About Understanding Sites

Use sites to collect or group collections (parcels, alignments, gradings, and feature lines) by a topology that they have in common.

In AutoCAD Civil 3D, you can manage objects with a common topology in a collection called a site. The objects that share in the topology are parcels, alignments, gradings, and feature lines.

Examples of sites include soil maps, watersheds, or subdivisions. Sites can geographically overlay each other as is shown in the following illustration, while remaining independent. For example, a soils map and a subdivision with roads and lots can overlay each other, but remain independent of each other. Therefore, a parcel in a soils site would never be affected by an alignment in a subdivision site, even if their extents overlap.

All objects in a site topology collection share a common topology and have relationships to each other.

Note:

Editing an object, or moving an object from one site to another, can cause changes to other objects that share the same topology.

When you create parcels and gradings, you specify a site for them. If you create these objects before explicitly creating a site, a default site named Site 1 is created for them.
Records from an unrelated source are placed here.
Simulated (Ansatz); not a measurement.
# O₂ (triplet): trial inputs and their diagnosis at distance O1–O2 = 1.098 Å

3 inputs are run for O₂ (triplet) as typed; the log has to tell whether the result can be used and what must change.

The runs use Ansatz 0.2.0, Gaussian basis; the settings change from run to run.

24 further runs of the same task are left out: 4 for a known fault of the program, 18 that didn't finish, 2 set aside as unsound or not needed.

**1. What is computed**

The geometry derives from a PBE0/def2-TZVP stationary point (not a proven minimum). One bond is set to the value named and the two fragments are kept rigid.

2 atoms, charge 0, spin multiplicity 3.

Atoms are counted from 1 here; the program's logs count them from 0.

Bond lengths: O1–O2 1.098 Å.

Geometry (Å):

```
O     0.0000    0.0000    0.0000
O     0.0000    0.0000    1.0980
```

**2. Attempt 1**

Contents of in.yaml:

When you create an alignment, you may either accept the default <none> site selection, place the alignment on an existing site, or create a new site. When an alignment is placed on a site, it will create parcels if it forms closed regions and subdivide existing parcels on the site if it crosses through them. Accepting the <none> site selection places the alignment in the top-level Alignments collection, which prevents it from forming or interacting with parcels or any other objects.

Note:

An object, such as an alignment, parcel, or grading, can only exist in one site. All dependent objects, such as profiles and sections, exist in the same site as the parent object.